According to the story, “It's planted in the midst of a bustling section of Bridge Street, which has seen a slew of development in recent years, including New Holland Brewing's Knickerbocker restaurant and The Sovengard, both of which opened in 2016.”

• Kroger announced last week that it will ban the use of single-use plastic bags in its stores by 2025, saying it will “transition from single-use to reusable bags and ultimately eliminate 123 million pounds of garbage annually sent to landfills,” USA Today reports. “That would quadruple the amount of plastic the retailer currently recycles.”

• Coca-Cola last week announced that it will spend $5.1 billion to acquire Costa Coffee, a British coffee shop chain.

Business Insider reports that “analysts say the move is likely to have a major impact on Starbucks, especially as it looks to grow in China, a region that both coffee chains are looking to expand in to drive sales.”

The move also enables Coca-Cola to better “compete with PepsiCo, its biggest rival, which has a partnership with Starbucks to distribute its ready-to-drink products to stores.”

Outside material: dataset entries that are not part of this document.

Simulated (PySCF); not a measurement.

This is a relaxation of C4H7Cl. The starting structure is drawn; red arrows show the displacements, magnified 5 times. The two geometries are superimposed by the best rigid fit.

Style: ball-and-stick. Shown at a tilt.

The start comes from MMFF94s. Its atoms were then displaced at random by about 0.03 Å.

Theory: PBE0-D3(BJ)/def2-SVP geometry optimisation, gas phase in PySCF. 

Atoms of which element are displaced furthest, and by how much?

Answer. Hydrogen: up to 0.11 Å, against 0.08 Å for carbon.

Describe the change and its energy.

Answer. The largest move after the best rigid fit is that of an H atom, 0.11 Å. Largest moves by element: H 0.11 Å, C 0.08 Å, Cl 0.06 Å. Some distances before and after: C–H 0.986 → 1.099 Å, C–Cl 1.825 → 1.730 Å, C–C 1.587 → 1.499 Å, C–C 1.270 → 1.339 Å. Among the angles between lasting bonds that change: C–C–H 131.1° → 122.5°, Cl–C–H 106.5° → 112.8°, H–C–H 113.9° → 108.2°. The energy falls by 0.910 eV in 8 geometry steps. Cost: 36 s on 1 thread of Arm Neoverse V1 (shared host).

And, USA Today reports that Coke also is acquiring Moxie, described as “a long-lived and beloved New England soda brand that is the official state beverage of Maine.” Coke is acquiring the brand, the story says, “from Coca-Cola of Northern New England, an independent bottling partner of the larger company that's in Bedford, New Hampshire.”

Terms of the deal were not disclosed.

Business Insider reports that Dunkin’ Brands is expanding the experimental name change of its flagship business - from “Dunkin’ Donuts” to just “Dunkin’” - “ to 30 more Boston-area locations and 20 nationwide locations.

“The name change is a small part of a major rebrand that includes adding cold-brew taps and digital ordering kiosks.”

However, the story also notes that longtime customers and traditionalists have complained about the change, saying they are “worried what the change means for their favorite chain.”

• The New York Times reports that there is a new legislative proposal in England that would make it illegal to sell energy drinks to young people, with one sticking point being whether it should apply to people 16 and under or 18 and under.

“A government statement on the proposal said that two-thirds of children ages 10 to 17, and a quarter of those from 6 to 9, consumed energy drinks,” the Times writes. “And it cited concerns including childhood obesity and the effects of caffeine and sugar on behavior in school … The government said that one 250-milliliter can of energy drink often contained around 80 milligrams of caffeine — the equivalent of a cup of coffee or nearly three cans of cola — and up to 60 percent more sugar on average than regular soft drinks. It said excessive consumption among children had been linked to headaches, sleep problems, stomach aches and hyperactivity.”

The Times notes that “many supermarkets and other major retailers in Britain already decline to sell energy drinks to children. But they remain readily available from smaller stores and vending machines.”